Some utils for blktrace binary output, including a translator to paraver trace format: Paraver at BSC
These utilities were created for IOLanes EU project and IOStack H2020 project to analyze what was happening in the I/O Stack.
Ramon Nou @ Barcelona Supercomputing Center (2014)
> ./configure
> make
The input file of the utilities is a binary trace generated with blktrace.
Example (you may need root to generate traces with blkltrace):
> blktrace -o trace -d /dev/sda
Stop the trace generation with ctrl+c
> blkparse -d bp.bin -i ~/trace -O
Using a blktrace trace, we can extract basic statistics about operations (merges, number of reads, syncs) that help to analyze the changes done in the filesystem. For example, if the I/O is better aligned we will have more merges, reducing the number of requests going to the disk driver.
> blktrace2stats -i <inputbinarytrace> -w (wiki output) -c (compact output) -W <width>
####Options
-
-i <inputbinarytrace>
is a blktrace trace, parsed using blkparse:blkparse -d <binarytrace> -i <trace>
-
-w
: Optional, activates mediawiki table output -
-c
: (Optional) Activates compacted format, Reads from the different layers (Issue, Dispatch, Complete) will be separated by a '/' instead of a tab -
-W <width>
: (Optional) Specifies the width of the columns. If the number does not fits the width, it will be rounded to K units.
The 0 process, follows the standard semantics of blktrace. Nearly all the completions are marked with the 0 process (root process). The process name is the last one, but it should not be considered as the only one.
ReadAheads are counted on the queue event, as they are converted to standard reads when they enter the scheduler.
Process PID RMD WMD R RS W WS RA M I D C
hexdump 7306 70 53 7288/7168/2196 0/0/0 0/2/113 0/3/56 2308 24 7288 7296 2365
MD=Metadata, R = READ, W = WRITE, S = SYNC, M = Merge, RA=Read Ahead, I = Send to Queues, D = Send to Driver, C = Complete,
On this example we can see how the number of request completed returning from the disk are low compared to the dispatched ones, merges are low so it means that the merges are done at the disk level.
Using a blktrace trace, we can extract a paraver trace to provide a timeline of the disk and process I/O activity.

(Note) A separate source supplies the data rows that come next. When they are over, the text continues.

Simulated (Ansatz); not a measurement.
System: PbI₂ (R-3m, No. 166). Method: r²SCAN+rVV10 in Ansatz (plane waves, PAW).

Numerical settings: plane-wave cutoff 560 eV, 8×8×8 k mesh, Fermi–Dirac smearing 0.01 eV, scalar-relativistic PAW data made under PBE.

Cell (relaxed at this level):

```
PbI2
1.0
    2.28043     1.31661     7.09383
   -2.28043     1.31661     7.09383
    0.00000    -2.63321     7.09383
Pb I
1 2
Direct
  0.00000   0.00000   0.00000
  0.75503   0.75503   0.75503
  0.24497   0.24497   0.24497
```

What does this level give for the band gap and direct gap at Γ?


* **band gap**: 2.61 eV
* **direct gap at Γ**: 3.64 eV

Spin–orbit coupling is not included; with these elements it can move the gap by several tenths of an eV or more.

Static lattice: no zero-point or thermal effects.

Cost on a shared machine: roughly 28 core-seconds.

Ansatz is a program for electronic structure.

> blktrace2prv -i <inputbinarytrace> -o <trace name> -c (communications)
####Options
-
-i <inputbinarytrace>
is a blktrace trace, parsed using blkparse:blkparse -d <binarytrace> -i <trace>
-
-o <trace name>
is the prefix of the paraver trace output -
-c
: (Optional) Activates the generation of communication lines (including physical and logical delays). The trace will become larger.
The disk process is virtual, and some of the operations are generated to keep the semantics of I/O Stack. However, use the original blktrace (via blkparse) to assess that all is working as intended.
I include a sample cfg, that shows how many accesses and where we have them in the disk.